Escape From Camp 14

I'm sure that most of you have heard about this incredible, courageous young man who escaped from a political internment camp in North Korea and is now telling his story. If you haven't -- well, here's your chance to watch an interview that is moving, haunting, and at times downright bewildering.

I've never been a fan of the mantra "well, someone has it worse off than you do". Yes it's true (and it's also true that someone always has it better off than you do, too), but the reason people complain about their situation -- and let's not kid ourselves, EVERYONE does -- is because you measure yourself against your peers and people you interact with face-to-face, not groups of people who you read about in the newspaper once in a blue moon.

Well, this guy has definitely had it worse off than you. So stop complaining.
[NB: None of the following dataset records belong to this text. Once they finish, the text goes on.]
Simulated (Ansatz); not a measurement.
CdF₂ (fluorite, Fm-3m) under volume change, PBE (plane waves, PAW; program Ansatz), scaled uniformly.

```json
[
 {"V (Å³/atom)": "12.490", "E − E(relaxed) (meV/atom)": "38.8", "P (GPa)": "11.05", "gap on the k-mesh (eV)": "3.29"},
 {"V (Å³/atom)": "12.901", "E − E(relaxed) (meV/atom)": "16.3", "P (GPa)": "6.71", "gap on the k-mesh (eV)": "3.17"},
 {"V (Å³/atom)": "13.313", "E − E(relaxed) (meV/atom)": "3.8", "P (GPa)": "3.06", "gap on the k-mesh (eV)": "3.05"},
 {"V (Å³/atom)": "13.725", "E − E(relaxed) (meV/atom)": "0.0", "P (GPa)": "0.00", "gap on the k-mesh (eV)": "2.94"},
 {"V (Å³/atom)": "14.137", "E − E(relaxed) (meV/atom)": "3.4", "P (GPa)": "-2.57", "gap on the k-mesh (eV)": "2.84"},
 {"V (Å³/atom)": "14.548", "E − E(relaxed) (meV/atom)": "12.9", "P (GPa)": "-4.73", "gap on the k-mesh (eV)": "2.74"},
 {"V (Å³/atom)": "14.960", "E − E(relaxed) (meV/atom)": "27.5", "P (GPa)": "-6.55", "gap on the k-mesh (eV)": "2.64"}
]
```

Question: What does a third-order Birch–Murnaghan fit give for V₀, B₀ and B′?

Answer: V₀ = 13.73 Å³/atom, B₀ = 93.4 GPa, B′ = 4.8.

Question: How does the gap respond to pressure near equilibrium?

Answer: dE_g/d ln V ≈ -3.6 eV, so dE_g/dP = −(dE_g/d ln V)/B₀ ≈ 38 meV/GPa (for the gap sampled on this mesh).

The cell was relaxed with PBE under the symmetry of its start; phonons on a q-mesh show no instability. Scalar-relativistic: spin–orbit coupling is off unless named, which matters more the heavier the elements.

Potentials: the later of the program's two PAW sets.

First and foremost, I have to say I was, until recently, blissfully ignorant of the true gravity of the political situation in North Korea. Sure, I'd read about Kim Jong-Il's kids, the fact that Kim Jong-Un was reported by the Chinese to be the sexiest man alive, and the extremely impoverished 25 million people who dwell in North Korea.

Part of it is almost comedic -- a bygone relic of the former era of powerful Communist states still "exists", in the loosest definition of the word. Part of it is, of course, sad...especially when friends of mine from South Korea talk about the situation and how it would likely be extremely straining to the [South] Korean economy if suddenly those 25 million people were emancipated and the North imploded.

But I was not aware that things like this still happened in the 21st century. Click the link and see for yourself...

The "three-generation rule"? Public executions at prison camps? My grandfather spent 8 years in a Siberian internment camp following WWII, and never spoke fondly of the conditions, but based on all of the stories, those gulags were paradise compared to the treachery that is Camp 14.

Sometimes it is just too easy, and perhaps too convenient, to forget how good we've got it here in the US. There's a lot to be said for having the right to stand in front of the White House and freely speak your mind about the President. In North Korea, that'll get you and two generations of your family sent to a death camp. Absolutely jaw-dropping.

Had you guys already seen this video? Thoughts? How should America act in response to this?

6 Comments
 

Recently I read "Under the Loving Care of the Fatherly Leader: North Korea and the Kim Dynasty" by Bradley K Martin. For part of the book the author had interviewed people who had escaped from the North, including prisoners and prison guards. Some of the stories were very grim. But outsiders still don't know the full extent of what goes on in those camps or what happened during the huge famine in the 90s.

 

This is just ridiculous. What is there to do to help the people of NK though? We got it good here in the US of A.

If your dreams don't scare you, then they are not big enough. "There are two types of people in this world: People who say they pee in the shower, and dirty fucking liars."-Louis C.K.